If such golden oldies as "Maniac," "I Love Rock 'n' Roll" and, of course, "Flashdance… What a Feeling" still run through your head, there's a show heading to Baltimore ready to scoop you up in a wave of feel-good nostalgia.
Those songs played an integral role in a 1983, critic-proof Paramount Pictures release called "Flashdance," about a young woman named Alex who worked as a welder in Pittsburgh, but dreamed of being a professional dancer.
Three decades later, along comes "Flashdance — The Musical," complete with the famous water-dousing dance scene that got many a teenage hormone racing in movie theaters.
It's one more in a long line of movies-turned-into-stage-vehicles, but it's not following the usual trajectory. Rather than saving a national tour until after a Broadway run, this show is doing the traveling first.
The tour opened last month, fittingly, in Pittsburgh, and will have visited about two dozen cities by midsummer. A Broadway opening has been talked about for August.
This is not the same "Flashdance" that opened in Plymouth, England, in 2008 and toured that country before hitting London's West End.
"I was invited to London to doctor the show," said director and choreographer Sergio Trujillo. "I decided that instead of fixing it I wanted to start from scratch."

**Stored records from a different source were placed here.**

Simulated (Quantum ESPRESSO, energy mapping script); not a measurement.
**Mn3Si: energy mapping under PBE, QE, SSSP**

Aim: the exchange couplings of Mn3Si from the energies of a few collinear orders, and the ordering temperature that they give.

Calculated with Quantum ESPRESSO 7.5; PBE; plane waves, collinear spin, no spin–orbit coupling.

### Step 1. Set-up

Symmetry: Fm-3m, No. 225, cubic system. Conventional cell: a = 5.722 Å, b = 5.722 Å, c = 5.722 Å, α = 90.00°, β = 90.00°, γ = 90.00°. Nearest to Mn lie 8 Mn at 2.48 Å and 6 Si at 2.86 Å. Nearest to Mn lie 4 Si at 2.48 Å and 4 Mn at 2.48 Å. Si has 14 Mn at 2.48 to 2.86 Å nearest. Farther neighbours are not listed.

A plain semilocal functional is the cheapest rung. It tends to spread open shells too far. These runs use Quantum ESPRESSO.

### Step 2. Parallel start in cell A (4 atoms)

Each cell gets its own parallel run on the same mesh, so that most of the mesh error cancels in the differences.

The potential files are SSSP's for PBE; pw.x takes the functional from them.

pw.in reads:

Trujillo, whose extensive credits include choreographing such award-winning shows as "Jersey Boys," "Memphis," "Next to Normal" and "The Addams Family," came to the "Flashdance" project with his own bit of nostalgia.
"I started dancing around the time I saw the movie," said the Colombian-born Trujillo, who was raised in Canada. "I was incredibly moved and inspired by it. It's a rags-to-riches, blue-collar story of someone who dreams to dance. And I started dancing late, just like Alex did."
By 1989, Trujillo was in New York dancing in hit Broadway shows; by 2005, he was choreographing them.
"Flashdance," with a book by Robert Cary and Tom Hedley (co-writer of the movie screenplay), has as a musical flash point the hits from the film.
"I inherited the [movie's] iconic songs," Trujillo said. "But we also needed songs that are character-driven or story-telling. That was important for us."
Cary and Robbie Roth fashioned more than a dozen new songs for the show. Those are not the only differences with the film.
Some characters have been cut or fused into one, for example. But none of the changes "depart too far away from the essence of the story," Trujillo said. "I understand how iconic the movie is. I wanted the audience to feel comfortable, to experience what they remember, but in such a way that it feels fresh."
One big thing that the two "Flashdance" products don't have in common has to do with the central character of Alex. Whatever qualities Jennifer Beals brought to the screen in that role, dancing was not one of them. Body doubles (including, at one point, a man) provided the vibrant moves.
Such sleight of eye could never be attempted live onstage.
"The challenge was finding dancers who could be triple and quadruple threats," Trujillo said, "dancers who were classically trained, but able to do jazz, hip hop, exotic dancing — and be able to sing."
The director/choreographer found his Alex in Emily Padgett, who has had featured roles on Broadway in "Grease," "Legally Blonde" and others.
Padgett, who sings 14 of the songs in "Flashdance," was used to tackling the vocal side of a musical. A dance-driven show was something else entirely. She started preparing for this assignment two years ago.
"When Sergio told me he was interested in me for this, I told him, 'There's no way. You're crazy.' But he never gave up on me," Padgett said. "This show is the hardest I've ever done. A one o'clock matinee can be a killer sometimes. That's when I wish I had a body double."
Padgett already had an advantage getting into the ambience of "Flashdance," having performed the female lead in another musical set in the same time period, "Rock of Ages."
"The '80s and me are very close," she said with a laugh.
That closeness is all the more remarkable given that she was born a year after the movie "Flashdance" was released.
In addition to fitting into the dance groove, the North Carolina-born Padgett found common ground with the character of Alex.
"I knew in elementary school that I wanted to be on Broadway," Padgett said. "There's a line from the movie, which I wish was in the [musical]: 'When you give up on your dream, you die.' That's what the show is all about. Alex just has to try, because if you don't always try, you'll regret it."
Padgett followed her own dream right out of high school, when she headed to New York, where she worked odd jobs before breaking into the business.
"Alex kept people at a distance, and being an actor in New York you sort of have to be that way," Padgett said. "She had a crippling fear of falling on [her] face, and I've definitely had that. So I do identify with her."
"Flashdance — The Musical" has not generated unreservedly enthusiastic reviews on the initial legs of the tour. Trujillo does not sound discouraged.
"'Wicked' didn't get great reviews, and look at how that ended up," he said. "I'm not saying this is another 'Wicked.' But you have to take the best you can from reviews. We are continuing to assess and work on the show."
Padgett, who finds the reviews "very helpful," pointed to another yardstick to measure how the tour is going.
"It's just like with 'Rock of Ages.' People hear songs they grew up with, songs that remind them of specific times in their lives," Padgett said. "You can feel the audience just open up. They're totally with us. We get standing ovations every night."